They're wider, but that's just because one "word" holds the whole instruction, instead of multiple bytes. In fact, reverse engineering efforts[0] (and the "RISC86" patent[1]) make clear that they're actually "vertical". Intel Goldmont (from [0]) has entries that are 176 bits each, but that's actually three (distinct) 48 bit uops and a 30 bit "sequence word".
Horizontal microcode is much simpler for in-order processors, but my understanding of this stuff seems like they wouldn't work well with the superscalar processors of today. Gating the hundreds of control lines seems (to me) like more effort than gating a few dozen bits of a uop.
In college we were tasked with designing a CPU. Mine was a stack oriented (started register based and retained the registers but most ops were on the stack) that used a very large microcode word, one per clock cycle of the instruction being executed. In the end, I was saving bits from the control word and doing "ready" signals between the blocks so that the microcode didn't need to drive everything. In theory, it could do more than one thing in a clock cycle if the stars aligned just right and there would be no dependencies. No instruction used the feature in the end, because the deadline was too close.

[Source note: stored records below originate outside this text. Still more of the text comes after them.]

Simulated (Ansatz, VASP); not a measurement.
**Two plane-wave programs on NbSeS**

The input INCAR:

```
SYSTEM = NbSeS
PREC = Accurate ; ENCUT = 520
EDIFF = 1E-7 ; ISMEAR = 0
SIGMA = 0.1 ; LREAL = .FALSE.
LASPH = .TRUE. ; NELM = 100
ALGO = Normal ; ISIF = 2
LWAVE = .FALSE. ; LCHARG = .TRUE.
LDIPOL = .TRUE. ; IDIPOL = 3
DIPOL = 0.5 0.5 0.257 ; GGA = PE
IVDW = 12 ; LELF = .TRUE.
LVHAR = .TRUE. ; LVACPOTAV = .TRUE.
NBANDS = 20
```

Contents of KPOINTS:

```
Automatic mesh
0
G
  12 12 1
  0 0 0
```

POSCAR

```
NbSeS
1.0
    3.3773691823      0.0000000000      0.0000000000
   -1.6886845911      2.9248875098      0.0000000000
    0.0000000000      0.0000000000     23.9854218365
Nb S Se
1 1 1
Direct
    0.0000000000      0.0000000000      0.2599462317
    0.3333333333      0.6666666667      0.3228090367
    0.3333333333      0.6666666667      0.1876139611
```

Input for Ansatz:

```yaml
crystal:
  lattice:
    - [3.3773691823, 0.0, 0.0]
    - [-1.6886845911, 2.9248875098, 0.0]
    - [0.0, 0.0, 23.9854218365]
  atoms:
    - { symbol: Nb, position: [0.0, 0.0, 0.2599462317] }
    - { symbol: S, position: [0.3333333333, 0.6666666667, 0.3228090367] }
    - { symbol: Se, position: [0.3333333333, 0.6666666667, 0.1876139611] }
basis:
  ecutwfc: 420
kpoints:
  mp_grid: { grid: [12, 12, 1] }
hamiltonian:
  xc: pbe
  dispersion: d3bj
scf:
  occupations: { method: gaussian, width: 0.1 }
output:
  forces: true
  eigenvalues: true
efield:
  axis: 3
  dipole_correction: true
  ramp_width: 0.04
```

Wish I had the time to implement it. OTOH, I'm glad I never had to debug all the analog glitches and timing bugs that design certainly would show when it colided with reality
Horizontal microcode is much simpler for in-order processors, but my understanding of this stuff seems like they wouldn't work well with the superscalar processors of today. Gating the hundreds of control lines seems (to me) like more effort than gating a few dozen bits of a uop.
[0]: https://github.com/chip-red-pill/uCodeDisasm
[1]: https://patents.google.com/patent/US5926642A